The next Citizens United, in the view of some of that decision’s most vigorous critics, may have nothing to do with campaign finance or the First Amendment.

Instead, corporations in a case the justices will hear this month seek not to spend their money but to avoid doing so by arguing that they have no liability under a 1789 statute for torts committed abroad in violation of international law or U.S. treaties.

The case, Kiobel v. Royal Dutch Petroleum Co., involves the Alien Tort Statute (ATS) and is scheduled for argument on Feb. 28. Kiobel will be heard in tandem with Mohamad v. Palestinian Authority, which raises a similar question involving claims against non-natural persons under a different statute — the Torture Victim Protection Act. Kiobel starkly pits the business community against human rights organizations.

“What is being asked of federal courts in these ATS cases is to create an international law not just for American corporations, which would be one thing, but international law for all foreign corporations that we could get jurisdiction over,” said international law scholar Michael Ramsey of the University of San Diego School of Law. “I don’t think that’s a role for federal courts or what the ATS was intended to do.”

But Katherine Gallagher of the Center for Constitutional Rights, which pioneered Alien Tort Statute litigation, countered, “Citizens United recognized rights of corporations. It’s important in this case that we’re also discussing obligations of corporations. It is particularly important as we see multinational corporations operating across borders and we see the role corporations now have globally and here at home.”

Galvanizing Corporate America

The Alien Tort Statute, also known as the Alien Tort Claims Act, originally appeared in Section 9 of the first Judiciary Act of 1789, which created the U.S. court system. The statute provides that “the district courts shall have original jurisdiction of any civil action by an alien for a tort only, committed in violation of the law of nations or a treaty of the United States.”

The act was largely dormant until 1980 when the U.S. Court of Appeals for the 2d Circuit decided Filartiga v. Pena-Irala. Represented by lawyers at the Center for Constitutional Rights, Dolly Filartiga filed a civil suit under the Alien Tort Statute against her brother’s murderer, the former Inspector General of Police in Ascension, Paraguay, seeking compensatory and punitive damages. Her lawyers argued that just as piracy was a violation of the law of nations when the Alien Tort Statute was enacted, torture was a crime against the law of nations in 1979 when her brother was murdered. The 2d Circuit agreed.

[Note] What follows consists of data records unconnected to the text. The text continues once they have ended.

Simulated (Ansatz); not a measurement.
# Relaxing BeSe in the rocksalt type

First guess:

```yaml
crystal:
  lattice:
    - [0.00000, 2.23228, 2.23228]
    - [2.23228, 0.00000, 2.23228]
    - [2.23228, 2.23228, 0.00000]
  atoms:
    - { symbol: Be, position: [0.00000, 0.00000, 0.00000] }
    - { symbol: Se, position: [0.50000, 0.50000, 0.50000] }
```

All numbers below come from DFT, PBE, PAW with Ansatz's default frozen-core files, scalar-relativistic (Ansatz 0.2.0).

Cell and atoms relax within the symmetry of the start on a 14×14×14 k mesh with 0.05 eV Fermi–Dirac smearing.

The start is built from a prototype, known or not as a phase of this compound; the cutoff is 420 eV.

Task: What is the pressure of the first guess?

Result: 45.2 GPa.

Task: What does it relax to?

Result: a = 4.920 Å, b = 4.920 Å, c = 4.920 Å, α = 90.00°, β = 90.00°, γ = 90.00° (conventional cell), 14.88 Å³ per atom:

Since then, there have been three waves of alien tort litigation: the prototypical Filartiga case — torture, killing or disappearance abroad committed by one alien against another alien; suits against U.S. corporations and some foreign corporations for participating in human rights abuses abroad, and suits against U.S. government officials or those acting at their direction, a wave that included the Iraq Abu Ghraib prison litigation.

In 2004, the Supreme Court ruled in its first substantive look at the scope of the Alien Tort Statute in Sosa v. Alvarez-Machain. The justices were asked whether Alvarez-Machain could recover damages against the United States and Mexican national Jose Sosa under the Alien Tort Statute and the Federal Tort Claims Act for his kidnapping from Mexico by Sosa and others at the instigation of the Drug Enforcement Administration. Alvarez-Machain was brought to the U.S. and acquitted in a criminal trial of charges that he had assisted in the torture and murder of a DEA agent.

The high court denied relief to Alvarez-Machain under both statutes. But the justices also rejected arguments by business and the then-Bush Administration that any claim for relief under the ATS, a jurisdictional statute only, requires a separate statute by Congress expressly authorizing a cause of action.

Although the case had nothing to do with corporations, it galvanized the business community, which saw a serious threat in the increasing number of Alien Tort Statute lawsuits charging corporations with human rights violations committed abroad.

Writing for the Sosa majority, Justice David Souter said history indicates that the Alien Tort Statute furnished jurisdiction for a relatively modest set of actions alleging violations of the law of nations, such as assaults on ambassadors, violations of safe conduct and piracy. Since Congress had done nothing in more than 200 years to preclude federal courts from recognizing a claim under the law of nations, he wrote, “Accordingly, we think courts should require any claim based on the present-day law of nations to rest on a norm of international character accepted by the civilized world and defined with a specificity comparable to the features of the 18th Century paradigms we have recognized.”